Needless to say, that makes foreign investment banks one of the most sought-after jobs in Japan.

But of course, there is a catch.
Japanese undergraduates have very little idea of what the world of finance is all about.

The world of finance is, in short, the intangible world that governs the economy. Though Lenin identifies key industries such as steel, coal, railways, etc. as the “Commanding Heights” of the economy, there is little doubt that in today’s world, the reins of the world economy is held firmly in the hands of the finance industry.

Of course, the description I’ve given above is ambiguous at best and completely unhelpful at worst. But the reality is that there always remains a great divide in opinion whenever it comes to financial parlay.

Take, for instance, two financial titans: Victor Neiderhoffer and Nassim Taleb. They’re both incredibly successful financiers.

Yet the two could not be any further apart.

Neiderhoffer has founded and run several hedge funs, which usually generate astronomical annual earnings, even by hedge-fund standards.

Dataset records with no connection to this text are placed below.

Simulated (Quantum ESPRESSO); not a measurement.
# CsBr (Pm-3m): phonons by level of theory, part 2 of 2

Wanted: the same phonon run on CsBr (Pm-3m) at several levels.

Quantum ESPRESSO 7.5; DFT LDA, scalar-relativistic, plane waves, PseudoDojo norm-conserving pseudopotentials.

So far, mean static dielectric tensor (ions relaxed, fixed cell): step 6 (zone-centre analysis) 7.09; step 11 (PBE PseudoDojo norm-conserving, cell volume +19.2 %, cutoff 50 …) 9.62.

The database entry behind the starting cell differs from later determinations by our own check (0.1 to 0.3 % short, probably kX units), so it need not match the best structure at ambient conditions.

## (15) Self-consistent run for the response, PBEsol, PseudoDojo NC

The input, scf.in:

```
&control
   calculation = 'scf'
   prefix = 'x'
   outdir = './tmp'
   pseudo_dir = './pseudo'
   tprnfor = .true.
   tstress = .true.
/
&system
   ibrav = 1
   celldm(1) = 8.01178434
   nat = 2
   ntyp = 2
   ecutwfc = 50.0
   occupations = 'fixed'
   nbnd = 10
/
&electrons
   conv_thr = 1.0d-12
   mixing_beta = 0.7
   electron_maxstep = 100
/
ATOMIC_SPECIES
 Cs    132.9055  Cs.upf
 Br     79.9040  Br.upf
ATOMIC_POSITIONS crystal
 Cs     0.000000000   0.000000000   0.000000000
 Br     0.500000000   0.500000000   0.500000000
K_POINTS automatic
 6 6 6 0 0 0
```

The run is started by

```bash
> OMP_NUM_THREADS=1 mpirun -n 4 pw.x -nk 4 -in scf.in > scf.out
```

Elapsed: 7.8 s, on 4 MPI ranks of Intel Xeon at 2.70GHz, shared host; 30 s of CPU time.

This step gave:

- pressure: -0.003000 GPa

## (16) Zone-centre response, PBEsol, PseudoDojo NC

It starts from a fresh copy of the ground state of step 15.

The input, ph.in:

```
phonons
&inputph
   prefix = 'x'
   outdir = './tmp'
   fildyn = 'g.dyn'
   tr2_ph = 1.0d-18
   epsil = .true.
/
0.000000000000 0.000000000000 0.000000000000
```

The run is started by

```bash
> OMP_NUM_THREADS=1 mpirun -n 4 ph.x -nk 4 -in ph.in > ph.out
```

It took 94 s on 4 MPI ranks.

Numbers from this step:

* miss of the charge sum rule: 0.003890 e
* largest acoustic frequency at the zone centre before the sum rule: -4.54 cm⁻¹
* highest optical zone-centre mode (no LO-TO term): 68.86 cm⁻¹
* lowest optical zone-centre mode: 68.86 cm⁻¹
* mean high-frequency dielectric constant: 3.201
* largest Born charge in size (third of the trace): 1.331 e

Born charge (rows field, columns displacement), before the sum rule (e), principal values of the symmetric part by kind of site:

Nassim Taleb, the author of several bestselling books including “Fooled by Randomness” (now a must-read for financial experts) and “The Black Swan,” runs a hedge fund as well. On most days – in fact, just about every single day, it loses money.

But once in a while, Neiderhoffer loses a fortune, while Nassim basks in newfound wealth.

What’s different about Neiderhoffer and Nassim is how they position themselves in the market. Neiderhoffer, after rigorous statistical and mathematical analysis, makes bets that, as far as track records are concerned, are usually right. In other words, in information economic parlance, Neiderhoffer uses information asymmetry to his advantage: he takes his time to gather superior information, which is how he repeatedly makes a killing.

Nassim positions himself completely differently: he bets that he doesn’t know anything at all. To make a complicated story short, he bets on market irregularities; he bets on the kind of things no one predicts will happen: like Sept. 11th and the global financial crisis.

That means on most day Nassim’s hedge fund will be bleeding. But every once in a while, on those days when every trader’s hands are flailing and clawing in despair (including Neiderhoffer), Nassim will be smiling.

Speaking of his hedge fund (which has become enormously successful thanks to the financial crisis) at a conference following the launch of his now much-acclaimed book The Black Swan, Nassim said: “We have billions under management now [...] and we still know nothing.”

The story of investors has a very long history. In fact, tulip futures had been bought and sold in the Netherlands centuries ago. Today, the world of finance is much more complicated, but the rules of the game are largely the same: for every investor’s position, there is an investor taking the opposite position and that only means one thing – someone’s betting on exactly the opposite thing you’re betting on.

And when investors nowadays have MBA’s and Ph.D’s from the most prestigious academic institutions in the world, when investors think they’re smarter than everyone else, when the only person left to out-smart is the genius next door, that only means one thing: get out while you’re still ahead.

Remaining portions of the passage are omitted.